Even about Wilmington this is true. I should say that there not one grove in three is being worked this year. To begin with, there is the investment in "sugar tools," no light expense for the man of small capital. Good sugar workers are not so common as they once were, and require good wages when they are to be obtained at all. It is customary to pay a man fifty dollars a month and his board, and his wages run whether the sap does or not. A start may be made and then adverse weather or the idiosyncrasies of the trees may keep the gang waiting a week, or even three. Even the men hired by the day get two dollars to two and a half. In some years the snow is not deep and the run of sap steady and prolonged. Then the farmer makes money. During other years the snow may be so deep that it is necessary to shovel out the roadways in the grove and go from tree to tree on snow shoes. Last year, owing to peculiar weather conditions, there was but a light run of sap, and it was soon over, lasting hardly three weeks. In consequence the crop was light. Yet maple sugar is distinctly a luxury for which the demand is greater than the present supply, and is likely to steadily increase. It is probable that the planting of large areas to especially productive trees on which the most scientific business methods were used would result in large profits. The trouble is that the season of production is short and all trees must be worked at the same time. Moreover, it takes twenty years for a seedling maple to grow to producing size, and the average investor does not care to wait that long for the first of his returns. In any case, it is a matter for the capitalist rather than the farmer, who does not usually look so far ahead for returns on his money.

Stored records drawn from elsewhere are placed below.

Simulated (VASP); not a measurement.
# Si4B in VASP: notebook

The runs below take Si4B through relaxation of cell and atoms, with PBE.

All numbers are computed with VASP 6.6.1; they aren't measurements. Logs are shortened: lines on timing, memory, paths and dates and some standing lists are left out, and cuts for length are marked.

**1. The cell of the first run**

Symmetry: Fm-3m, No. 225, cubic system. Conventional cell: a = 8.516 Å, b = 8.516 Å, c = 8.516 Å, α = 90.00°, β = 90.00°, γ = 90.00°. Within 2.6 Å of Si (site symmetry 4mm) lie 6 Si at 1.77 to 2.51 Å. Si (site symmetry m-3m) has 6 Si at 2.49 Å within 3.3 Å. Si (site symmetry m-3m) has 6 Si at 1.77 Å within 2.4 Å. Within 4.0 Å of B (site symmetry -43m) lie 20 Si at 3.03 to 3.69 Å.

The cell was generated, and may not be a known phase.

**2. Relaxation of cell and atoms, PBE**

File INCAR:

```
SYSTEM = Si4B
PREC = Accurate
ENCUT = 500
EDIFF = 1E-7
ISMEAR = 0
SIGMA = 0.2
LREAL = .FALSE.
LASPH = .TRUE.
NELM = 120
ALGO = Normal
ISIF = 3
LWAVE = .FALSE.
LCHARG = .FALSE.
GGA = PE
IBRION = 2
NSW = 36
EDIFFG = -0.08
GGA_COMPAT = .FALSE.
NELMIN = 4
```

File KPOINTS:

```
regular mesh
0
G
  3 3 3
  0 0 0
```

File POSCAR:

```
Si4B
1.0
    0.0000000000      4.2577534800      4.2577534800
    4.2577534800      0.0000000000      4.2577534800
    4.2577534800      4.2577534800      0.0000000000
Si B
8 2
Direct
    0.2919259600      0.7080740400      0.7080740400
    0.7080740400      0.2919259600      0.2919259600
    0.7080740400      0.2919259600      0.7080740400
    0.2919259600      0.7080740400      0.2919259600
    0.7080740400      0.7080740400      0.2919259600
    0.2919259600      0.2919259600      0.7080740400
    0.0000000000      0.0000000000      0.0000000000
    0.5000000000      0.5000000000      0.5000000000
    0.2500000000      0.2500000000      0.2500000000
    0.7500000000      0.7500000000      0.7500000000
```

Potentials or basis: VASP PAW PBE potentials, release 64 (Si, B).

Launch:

Along with the improvements in the sugar house have come many in the methods of getting the sap from the trees. The pioneer method was to "box" them. This meant cutting a receptacle in the tree itself large enough to hold a pint or so of the liquid which ran into it. Boxing, year after year, was destructive to the trees which, nevertheless, survived a vast amount of it. It is probable that boxing has not been carried on in the Vermont groves for more than fifty years, yet there are trees standing to-day which show marks of the old-time method. On what was known once as the Kathan farm, just west of the Connecticut River in Dummerston, still stand a few trees of what is believed to be the first grove in the State from which white men made maple sugar in any quantity. Thirty-three of these veterans were there in 1874, but now only nine remain. They are gigantic trees, free of limbs to a great height and one at least sixteen feet in circumference. At the base can be seen the knotted, uneven growth covering the scars of nearly seventy years of "boxing." After the boxing method came the tapping iron, almost as hard on the trees. A slanting kerf, an inch deep and four inches long, was first made. Then the iron with a half-circle cutting edge was driven in deep at the bottom of this to make a place for the spout of hard wood, grooved with a gouge and finished with drawshave and pocket-knife. Troughs of white maple or basswood, split in halves, dug out with the axe and smoothed with the gouge, were used to catch the sap, which was gathered in hand-made pails hung from a "sap-yoke" which rested on the bearer's shoulders and took the weight.
The boiling was in the big black iron kettle which the elder Grimes remembers so well. It was hung by chains from a pole set up on two crotched sticks. Beneath it were two big green logs between which the fire was kept. Sugar houses were unknown and dry wood was rare, yet with care a respectably clean sugar was made.
A piece of wood taken from one of these trees in 1873 is still preserved in Vermont. It is twenty inches by four, yet it shows five boxing places, two deep in the wood and three that the later growth of the tree had not been able to cover. Sugar was made from these trees in 1764, and they were tapped each year by some member of the Kathan family until 1862. One of the largest of these trees was cut in 1858, and the number of concentric rings of growth showed that nearly a hundred years had then passed since the tree was first boxed for sap. In 1894 another was cut, having a box mark only three inches beneath the surface of the wood, showing that in this tree at least someone had gone back to the ancient method not more than half a generation before the date of cutting the tree. Probably scattered trees of the groves of a century and a half ago still stand in other portions of the State, carrying deep in their heart wood the scars of the old-time sugar making.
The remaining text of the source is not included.